I had hoped to use part of my Series Project (where I store all common things between projects like Character Sheets, etc.) for my Scratchpad (supplementing Research with Notes), using the template, but things kept falling apart when switching views from Notes to other things that use the Binder and gave me too much of a headache.

I’ll stick with Scratchpad and using File Explorer for searching, after all search results look into the content of the RTF files as well, so I’m not really gaining anything having a dedicated Scrivener Scratchpad project. I generally dump ideas in Scratchpad and sometime go back, but more often than not, not.

The Scratchpad location is defined in (on the Mac) the Scrivener → Settings → General → Scratchpad tab. Like all Scrivener-wide settings, the information is stored in Scrivener’s preferences file.

The location of the External Folder (if any), is project-specific and therefore is stored as part of the project information. (For this reason, using an External Folder as a pointer to the Scratchpad is not supported and probably will not work. It is not possible to share a single External Folder between multiple projects.)

Front matter and back matter designations are made exclusively by the Compile command. The Binder doesn’t know (or care) that a particular document is “special” in that way.

It makes sense that users are “locked out” of certain folders, else they’d be closing one project that’s syncing (which could be from a couple of seconds to a long while) as part of its close down procedure and trying to invoke a Scratchpad entry in another project, lock-up Scrivener and report a buggy application.

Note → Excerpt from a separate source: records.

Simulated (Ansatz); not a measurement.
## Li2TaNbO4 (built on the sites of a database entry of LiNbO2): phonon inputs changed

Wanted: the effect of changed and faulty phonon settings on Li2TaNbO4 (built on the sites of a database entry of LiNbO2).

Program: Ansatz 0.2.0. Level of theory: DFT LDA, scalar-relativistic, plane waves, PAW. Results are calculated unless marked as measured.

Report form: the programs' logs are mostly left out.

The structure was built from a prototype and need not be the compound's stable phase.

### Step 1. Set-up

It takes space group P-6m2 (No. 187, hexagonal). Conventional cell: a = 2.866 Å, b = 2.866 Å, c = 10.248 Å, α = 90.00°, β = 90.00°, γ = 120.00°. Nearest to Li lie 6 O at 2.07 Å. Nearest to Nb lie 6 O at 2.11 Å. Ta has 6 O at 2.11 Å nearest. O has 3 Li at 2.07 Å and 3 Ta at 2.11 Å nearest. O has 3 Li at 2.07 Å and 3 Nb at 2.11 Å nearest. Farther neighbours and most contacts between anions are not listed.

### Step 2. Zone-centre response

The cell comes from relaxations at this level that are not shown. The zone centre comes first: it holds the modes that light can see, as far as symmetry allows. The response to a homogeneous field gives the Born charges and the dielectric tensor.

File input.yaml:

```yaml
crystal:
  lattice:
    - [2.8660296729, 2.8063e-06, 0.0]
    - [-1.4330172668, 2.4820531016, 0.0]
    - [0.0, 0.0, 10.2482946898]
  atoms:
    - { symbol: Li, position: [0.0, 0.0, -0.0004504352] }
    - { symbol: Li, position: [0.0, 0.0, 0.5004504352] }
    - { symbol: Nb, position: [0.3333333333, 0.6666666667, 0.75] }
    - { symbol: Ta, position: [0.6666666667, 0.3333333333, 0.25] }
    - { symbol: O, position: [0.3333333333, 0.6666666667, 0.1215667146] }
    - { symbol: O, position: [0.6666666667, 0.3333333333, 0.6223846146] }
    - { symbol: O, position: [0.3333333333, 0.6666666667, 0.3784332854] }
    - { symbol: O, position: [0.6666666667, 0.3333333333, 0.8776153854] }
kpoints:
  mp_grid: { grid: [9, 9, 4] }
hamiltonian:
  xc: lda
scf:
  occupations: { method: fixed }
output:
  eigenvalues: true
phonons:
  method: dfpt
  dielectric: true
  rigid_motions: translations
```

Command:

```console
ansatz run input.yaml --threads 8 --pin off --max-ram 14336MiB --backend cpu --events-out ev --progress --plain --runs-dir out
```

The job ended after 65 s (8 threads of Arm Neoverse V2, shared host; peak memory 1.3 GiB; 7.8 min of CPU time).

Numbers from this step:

What seems to be happening when I try using Scrivener’s Sync Folder functionality with the folder assigned to Scrivener’s Scratchpad documents (rich text documents) is that Scrivener seems experience a recursion loop. It appears that Scrivener performs some sort of live backup to the Scratchpad, triggered by a Mac Finder last modified system notification event that is itself triggered by Scrivener’s auto saving loop? Long and short… don’t try this at home kids!

As I said, what you are doing is not supported and entirely at your own risk.